Dagong Maintains the Sovereign Credit Ratings of the Republic of Peru with a Stable Outlook

发布时间:2017-05-10 13:49:22    点击:

Dagong Maintains the Sovereign Credit Ratings of the Republic of Peru with a Stable Outlook

Dagong Global Credit Rating Co., Ltd.

May 9th, 2017

  Dagong Global Credit Rating Co., Ltd. (“Dagong”) has decided today to maintain both the local and foreign currency sovereign credit ratings of the Republic of Peru (“Peru”) at BBB+, each with a stable outlook. Peru's political environment is basically stable. The banking system remains stable. De-dollarization continues to advance. Although Peru's economic growth is slowing temporarily and the fiscal deficit is rising slightly, the optimized debt structure, the increased balance of payments surplus and ample foreign exchange reserves should guarantee the stability of government solvency in terms of both local and foreign currency.

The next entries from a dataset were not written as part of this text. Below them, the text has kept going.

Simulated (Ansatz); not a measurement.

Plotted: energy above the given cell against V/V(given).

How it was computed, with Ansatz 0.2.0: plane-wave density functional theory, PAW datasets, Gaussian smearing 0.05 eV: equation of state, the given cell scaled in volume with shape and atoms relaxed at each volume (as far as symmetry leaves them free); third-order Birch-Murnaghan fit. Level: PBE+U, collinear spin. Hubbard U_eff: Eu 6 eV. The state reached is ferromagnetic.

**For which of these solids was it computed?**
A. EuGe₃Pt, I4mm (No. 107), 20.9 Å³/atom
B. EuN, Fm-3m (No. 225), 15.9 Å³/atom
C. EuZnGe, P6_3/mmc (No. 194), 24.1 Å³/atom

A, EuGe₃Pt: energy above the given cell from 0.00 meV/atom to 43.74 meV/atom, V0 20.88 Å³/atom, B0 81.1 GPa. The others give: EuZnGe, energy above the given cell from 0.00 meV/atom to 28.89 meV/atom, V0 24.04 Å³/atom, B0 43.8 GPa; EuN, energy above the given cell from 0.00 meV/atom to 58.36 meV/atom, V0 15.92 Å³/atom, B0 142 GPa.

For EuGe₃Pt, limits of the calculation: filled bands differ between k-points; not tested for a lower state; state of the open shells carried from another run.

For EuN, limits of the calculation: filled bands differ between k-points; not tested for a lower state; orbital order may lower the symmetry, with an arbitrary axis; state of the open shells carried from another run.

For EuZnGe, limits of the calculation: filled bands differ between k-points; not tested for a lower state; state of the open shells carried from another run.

  The primary reasons for maintaining the sovereign credit ratings of Peru are as follows:

  1. The debt repayment environment remains fundamentally stable. The new government is committed to advancing economic liberalization and strengthening public security. However, progress will be slow due to implementation capacity constraints and corruption. Although asset quality has deteriorated, given the fact that the increase in loan interest rates led to increased borrowing costs, the banking system remains generally sound. De-dollarization continues to advance, and the credit environment is basically stable.

  2. The slowdown in private consumption growth dragged down economic growth slightly, but structural problems will constrain long-term economic growth. In the short term, the impact of rising borrowing costs is transferred to employment and the real income of residents, and consumer confidence is declining. This is leading to a slowdown in private consumption growth. Although the government planned to increase spending on transport and communications, education, agriculture, internal affairs, and labor markets through the introduction of an economic stimulus plan, as well as taking measures to accelerate delayed projects and increase public spending for the reconstruction of areas affected by El Niño, it is difficult to completely offset the negative impact of the slowdown in private consumption on the economy. Peru’s economic growth is expected to be slightly reduced to 3.5% in 2017. Subsequently, private investment will gradually resume a faster pace of growth, supported by the re-start of the operation of main projects and through future investment projects. Peru's economic growth is expected to rise to 3.7% in 2018. In the medium and long terms, the new government’s economic liberalization reform will help to stimulate economic growth. But corruption, informal employment and other issues will suppress the economic growth potential. Peru's average economic growth rate is expected to be 3.5% in the medium and long terms.

  3. The government’s fiscal deficit will widen slightly in the short term, but the government’s debt repayment sources remain stable. Given the fact that the economic stimulus plan will increase government expenditure, it is expected that the general government’s fiscal deficit will expand to 2.8% in 2017 and narrow slightly to 2.6% in 2018. With the gradual implementation of the government's fiscal consolidation policy, the fiscal deficit will gradually narrow. It is expected that the financing needs of the general government will be 3.5% and 3.4% of GDP respectively in 2017 and 2018. Thanks to domestic debt financing and concessional loans from international institutions, the government’s debt repayment sources will remain stable.

  4. The government’s debt burden rose slightly over the recent short term, but its solvency remains stable. The average debt maturity increased in the tracking period. Because of the economic stimulus plan, it is expected that Peru’s general government debt burden will increase to 26.0% in 2017 and 27.0% in 2018. But the optimized debt structure ensures government solvency in the local currency. Peru's external debt burden rate was only 38.2% at the end of 2016. An improved balance of payments and ample foreign exchange reserves will guarantee stable government solvency in foreign currency.

  In the short-term, although Peru's economic growth is expected to slow slightly and the fiscal deficit is expected to rise slightly, the optimized debt structure, the increased balance of payments surplus and ample foreign exchange reserves will ensure stable government solvency. Therefore, Dagong has decided to maintain a stable outlook for both the local and foreign currency sovereign credit ratings of Peru for the next one to two years.